And here’s where Goodwin channels something deeper, something Steyn-like in its audacity. He doesn’t tiptoe around the cultural contradictions brought by this massive influx of people from societies with radically different values. Instead, he confronts the elephant in the room with figures that would make even the most hardened optimist squirm: 86% of immigrants now come from outside Europe, often from countries whose histories, cultures, and religions are not only different from Britain’s but, in many cases, incompatible with it. This isn’t xenophobia; it’s arithmetic — the arithmetic of cohesion, trust, and the long-term viability of a shared national project.
Goodwin’s genius lies in connecting the dots between social trust and national survival. Trust is the invisible glue that holds societies together, enabling them to function even when individuals are strangers to one another. Yet how can trust thrive in a society where its newest members arrive not to assimilate but to live in parallel worlds, governed by values and norms that bear no resemblance to those of their hosts? Goodwin doesn’t mince words: it can’t.

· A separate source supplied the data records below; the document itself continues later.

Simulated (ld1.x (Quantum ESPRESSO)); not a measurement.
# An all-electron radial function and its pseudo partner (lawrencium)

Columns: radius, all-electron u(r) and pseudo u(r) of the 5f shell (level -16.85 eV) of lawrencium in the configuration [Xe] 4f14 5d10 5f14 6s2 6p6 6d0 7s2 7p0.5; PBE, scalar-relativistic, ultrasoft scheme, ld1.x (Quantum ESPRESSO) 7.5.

The most damning part of Goodwin’s critique is his exposure of the sheer scale of transformation. A city the size of Birmingham added to Britain in just one year? From places with vastly lower levels of education, skills, and cultural affinity? This isn’t mere migration; it’s an upheaval. And what makes it even more galling is that it’s happening without a plan, without debate, and, most egregiously, without the consent of the British people. As Goodwin asks, where is the expert class with their grand strategies for integration and cohesion? Their silence is deafening.
If the first half of Goodwin’s essay sets the stage, the second half delivers the gut punch—a detailed, damning indictment of how mass immigration has not only stretched Britain’s resources to breaking point but fundamentally undermined the social contract that binds its people together. And he spares no one in his critique, skewering politicians from both sides of the aisle for their cowardice, duplicity, and outright contempt for the voters who trusted them.
Goodwin paints a picture of a Britain groaning under the weight of sheer numbers. With 728,000 people arriving on net in a single year—more than double the figure in the heady days of Brexit optimism—the promises of “taking back control” now look like a cruel joke. These aren’t just abstract statistics; they represent millions of new demands on an already overstretched infrastructure: housing, schools, healthcare, and basic public services. And yet, as Goodwin rightly points out, this transformation occurs against a backdrop of austerity, where winter fuel payments for pensioners are slashed while the government pours billions into housing illegal migrants in hotels with amenities that most Britons can scarcely afford.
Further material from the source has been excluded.